In 2008 I saw a book based on the show, with the women’s spoken contributions transcribed and maybe edited, and bought it for my girlfriend/fiancee/wife, who, as far as I know, never read it. For about a week I have been browsing through it. The women’s levels of Korean varies, and I am able to get the gist of most of what they say, most of some sentences and all of occasional sentences. In one case, I understood a whole paragraph:

한국에서 만든 브라지어 너무너무 귀여워서 사고 싶어요. 하지만 나는 못 사. 한국 브라지어 너무 작아요~. D컾까지밖에 없어. 영국에는 F컾까지 있어. 나 영국에서 D컾 했지만 한국 D컾 너무 작아요. 캐서린과 도미니크도 힘들 거야.

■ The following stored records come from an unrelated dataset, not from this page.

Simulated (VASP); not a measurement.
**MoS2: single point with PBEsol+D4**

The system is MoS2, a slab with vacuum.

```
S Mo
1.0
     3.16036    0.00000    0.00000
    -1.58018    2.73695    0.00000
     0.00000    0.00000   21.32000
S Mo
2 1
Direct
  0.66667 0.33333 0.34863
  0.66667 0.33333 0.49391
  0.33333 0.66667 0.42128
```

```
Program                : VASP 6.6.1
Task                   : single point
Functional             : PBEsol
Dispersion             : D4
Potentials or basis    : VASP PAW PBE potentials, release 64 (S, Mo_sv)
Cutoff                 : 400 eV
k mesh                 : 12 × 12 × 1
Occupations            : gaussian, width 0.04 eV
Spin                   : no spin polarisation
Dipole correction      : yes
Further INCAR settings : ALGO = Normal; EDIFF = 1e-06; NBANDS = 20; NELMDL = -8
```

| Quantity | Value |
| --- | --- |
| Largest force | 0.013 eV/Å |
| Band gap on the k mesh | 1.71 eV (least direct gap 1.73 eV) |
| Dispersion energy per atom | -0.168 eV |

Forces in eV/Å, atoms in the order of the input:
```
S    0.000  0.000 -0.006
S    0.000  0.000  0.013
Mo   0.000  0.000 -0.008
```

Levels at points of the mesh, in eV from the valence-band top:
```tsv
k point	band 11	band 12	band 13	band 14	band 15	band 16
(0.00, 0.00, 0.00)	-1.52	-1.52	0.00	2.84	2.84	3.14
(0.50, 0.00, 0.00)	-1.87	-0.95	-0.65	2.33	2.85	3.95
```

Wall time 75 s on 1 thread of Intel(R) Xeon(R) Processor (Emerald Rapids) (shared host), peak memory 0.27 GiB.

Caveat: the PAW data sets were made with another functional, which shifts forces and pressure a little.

I have no idea why I read that paragraph (it’s towards the end of the book – I’ve been browsing) and I have no idea why I can understand it all. If you don’t read Korean, I’ll just point you to the fact that a young woman is talking about D컾 and F컾 and let you guess from there.

From the information at the back of the book, that young woman had been learning Korean for three and a half years at the time. I certainly couldn’t put paragraphs like that together at that stage. In fact I probably couldn’t speak paragraphs like that now.

(I think I’ve typed that paragraph correctly. Anything strange may be her spoken Korean or may be my typed Korean.)

The correctly spelled wrong word

Some years ago I read a book which I won’t identify for reasons I’ll explain in a moment. Unfortunately, I couldn’t help noticing two correctly spelled wrong words: elicit instead of illicit and principals instead of principles. I’m currently re-reading it, and unfortunately have noticed two more: bell-weather for bell-wether and born for borne.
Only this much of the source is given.